Laramide Structures in Basement and Cover of the Beartooth Uplift
Near Red Lodge, Montana1Donald U. Wise2
©Copyright 2000. The American Association of Petroleum Geologists. All rights
reserved.
1Manuscript received August 20, 1998; revised manuscript received June 21,
1999; final acceptance September 3, 1999.

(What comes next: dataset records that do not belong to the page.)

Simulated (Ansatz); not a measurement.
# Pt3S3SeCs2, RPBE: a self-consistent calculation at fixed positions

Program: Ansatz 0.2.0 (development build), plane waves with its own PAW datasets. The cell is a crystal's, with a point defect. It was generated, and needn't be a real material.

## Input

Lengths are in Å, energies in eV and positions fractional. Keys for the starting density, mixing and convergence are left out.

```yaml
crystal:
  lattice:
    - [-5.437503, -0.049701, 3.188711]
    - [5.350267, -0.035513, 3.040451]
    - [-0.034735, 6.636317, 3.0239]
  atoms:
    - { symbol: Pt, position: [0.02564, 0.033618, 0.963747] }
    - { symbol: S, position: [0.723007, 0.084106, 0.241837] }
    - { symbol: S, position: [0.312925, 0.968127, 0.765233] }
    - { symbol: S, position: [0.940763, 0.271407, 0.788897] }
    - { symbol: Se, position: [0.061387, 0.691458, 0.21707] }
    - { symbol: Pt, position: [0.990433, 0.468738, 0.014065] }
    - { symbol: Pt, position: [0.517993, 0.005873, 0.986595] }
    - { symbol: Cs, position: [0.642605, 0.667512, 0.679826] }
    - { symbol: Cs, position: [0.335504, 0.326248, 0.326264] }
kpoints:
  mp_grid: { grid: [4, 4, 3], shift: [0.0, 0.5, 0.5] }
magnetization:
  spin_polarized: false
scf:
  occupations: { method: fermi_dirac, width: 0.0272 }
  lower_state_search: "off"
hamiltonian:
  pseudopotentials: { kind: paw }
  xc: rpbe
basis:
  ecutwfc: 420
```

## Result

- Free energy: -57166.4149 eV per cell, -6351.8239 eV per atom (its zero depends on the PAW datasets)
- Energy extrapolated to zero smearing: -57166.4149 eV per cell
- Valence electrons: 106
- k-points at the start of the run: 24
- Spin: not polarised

2Department of Geosciences, Franklin and Marshall College, Lancaster, PA
17604-3003; e-mail: [email protected]
The Yellowstone Bighorn Research Association field camp at Red Lodge served as a base for
work on this project on and off over the last 40 years. Members of that association, as
well as Alan and Helen Weaver of Red Lodge, were of great assistance. Much of the work in
the 1970s and 1980s was done at the University of Massachusetts at Amherst. Final
manuscript preparation was as a research associate at Franklin and Marshall College.
Grateful acknowledgment is given for the sharpening and refining of ideas and data by a
host of friends, associates, colleagues, and former students, all of whom managed to
overcome their natural shyness to highlight many inherent problems. John Bartley, Edward
Beutner, Peter DeCelles, Richard Hoppin, Neil Mancktelow, and Walter Snyder provided
helpful reviews; however, none of the above should be held culpable for the final product.
ABSTRACT
Ramp mechanisms associated with decoupling of a 6-7-km-thick basement slab may have
been responsible for progressively more and more horizontal components of thrusting of the
northeast corner of the Beartooth uplift near Red Lodge, Montana. As part of a nearly
right-angle corner of the uplift, two apparent tear faults bound a 7-km-long block of
Laramide mountain-front structures. New roadcuts and a deep well through basement refine
geometry of range overthrusting and show that these apparent tear faults are really
pivoting normal faults that cut frontal thrust structures on either side of an uplifted
corner flap. A ship's prow analogy of late-stage horizontal thrust motion is proposed with
the "bow wave" causing uplift and rotation of the corner flap. Volumetric
adjustments associated with late-stage stuffing of basin material beneath frontal thrusts
plus deeper duplexing of basement beneath the uplift helped define final details of range
geometry, a mechanism probably applicable elsewhere in the middle Rocky Mountains.